ARCHBOLD, Ohio - For the second time in just over a year, union members affiliated with the Northwest State Community College Education Association here have issued a vote of no confidence against college President Betty Young.
The vote, which union members say stems from repeated violations of their contract and unilateral changes made at the campus without negotiation, also applies to members of the college's board of trustees.
Betty Elling, a labor relations consultant for the Ohio Education Association, said yesterday that the no-confidence vote was taken previously but wasn't released publicly until now because of ongoing issues that haven't been resolved.
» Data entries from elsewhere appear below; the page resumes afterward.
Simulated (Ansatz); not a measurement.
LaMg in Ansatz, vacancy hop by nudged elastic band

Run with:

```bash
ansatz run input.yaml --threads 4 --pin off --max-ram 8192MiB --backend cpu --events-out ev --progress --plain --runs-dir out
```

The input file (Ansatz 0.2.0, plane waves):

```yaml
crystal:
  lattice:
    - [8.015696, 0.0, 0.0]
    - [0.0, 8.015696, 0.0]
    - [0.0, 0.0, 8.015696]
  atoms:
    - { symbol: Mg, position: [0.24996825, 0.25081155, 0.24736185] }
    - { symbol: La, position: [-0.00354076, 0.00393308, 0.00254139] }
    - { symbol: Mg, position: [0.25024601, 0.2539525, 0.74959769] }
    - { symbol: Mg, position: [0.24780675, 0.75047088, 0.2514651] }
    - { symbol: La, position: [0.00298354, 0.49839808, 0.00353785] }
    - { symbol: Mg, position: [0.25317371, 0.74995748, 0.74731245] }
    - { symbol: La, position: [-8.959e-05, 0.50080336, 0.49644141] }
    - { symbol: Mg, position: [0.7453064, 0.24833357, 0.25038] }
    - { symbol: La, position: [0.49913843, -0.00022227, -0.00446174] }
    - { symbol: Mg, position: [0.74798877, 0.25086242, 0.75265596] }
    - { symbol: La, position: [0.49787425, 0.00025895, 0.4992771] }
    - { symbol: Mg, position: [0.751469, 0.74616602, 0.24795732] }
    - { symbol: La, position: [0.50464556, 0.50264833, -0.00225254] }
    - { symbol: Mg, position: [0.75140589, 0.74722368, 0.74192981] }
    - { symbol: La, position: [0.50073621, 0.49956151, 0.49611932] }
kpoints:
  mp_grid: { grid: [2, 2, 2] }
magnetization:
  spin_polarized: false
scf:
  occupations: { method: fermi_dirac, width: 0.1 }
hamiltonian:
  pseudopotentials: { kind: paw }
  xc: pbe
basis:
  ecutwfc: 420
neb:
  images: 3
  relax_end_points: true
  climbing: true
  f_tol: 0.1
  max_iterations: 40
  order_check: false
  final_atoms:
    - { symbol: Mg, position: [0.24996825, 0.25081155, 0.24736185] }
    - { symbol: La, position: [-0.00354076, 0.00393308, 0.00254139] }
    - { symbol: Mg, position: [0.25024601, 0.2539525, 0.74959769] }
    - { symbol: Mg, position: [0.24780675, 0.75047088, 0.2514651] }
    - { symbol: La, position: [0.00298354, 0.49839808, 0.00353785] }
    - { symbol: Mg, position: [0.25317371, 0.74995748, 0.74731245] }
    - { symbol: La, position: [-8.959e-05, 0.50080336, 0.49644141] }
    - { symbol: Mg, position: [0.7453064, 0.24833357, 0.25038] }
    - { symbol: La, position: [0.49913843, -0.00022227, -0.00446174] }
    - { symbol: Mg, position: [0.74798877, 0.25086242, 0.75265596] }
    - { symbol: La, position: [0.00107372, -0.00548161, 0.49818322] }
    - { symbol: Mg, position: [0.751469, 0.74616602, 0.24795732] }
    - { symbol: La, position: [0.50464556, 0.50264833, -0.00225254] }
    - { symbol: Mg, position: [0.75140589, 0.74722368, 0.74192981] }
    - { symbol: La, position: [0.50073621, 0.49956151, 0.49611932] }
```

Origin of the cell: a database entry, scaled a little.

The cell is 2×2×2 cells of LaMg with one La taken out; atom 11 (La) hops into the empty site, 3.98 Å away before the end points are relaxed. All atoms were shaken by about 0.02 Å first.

"This is all the association is trying to do is to have a working relationship with the administration. But every time we take a step forward, they take a step back," she said.
Union officials, who represent 105 faculty members and support staff at the college, said recent mediation arranged by the State Employment Relations Board broke down. The issue involved changes that were made in August, 2004, in the student services area.
College leaders yesterday disputed the union's claims, saying they did try to negotiate but members walked out and later filed an unfair labor practice charge against administrators.
In a prepared statement, Ms. Young, who took over as Northwest State's president in 2003, strongly denounced the union's latest action of a no vote.
"The association has chosen incivility as a protest strategy and has misused the collective bargaining process in hurtful ways to its members, our students, and our administrators," she said in the statement.
"The vote of no confidence has nothing to do with poor leadership of the board or administra-tion. It is a weapon, a strategic use of incivility, intended to bring pressure to bear on the administration to stop all change," the statement continued.
"As the president of this college, I will not personally tolerate incivility on our campus."
A spokesman for the college said Ms. Young was unavailable for further comment yesterday.
Sue Derck of Antwerp, Ohio, chairman of the board of trustees, could not be reached for comment yesterday. But she said in the same statement trustees fully support the administration in its attempt to work within the labor agreement.
Earlier this month, the board of trustees extended Ms. Young's contract for three more years and increased her salary by 1.5 percent to $119,060 from $117,300. She also was offered a 7.5 percent increase in her long-term compensation package with additional retirement benefits.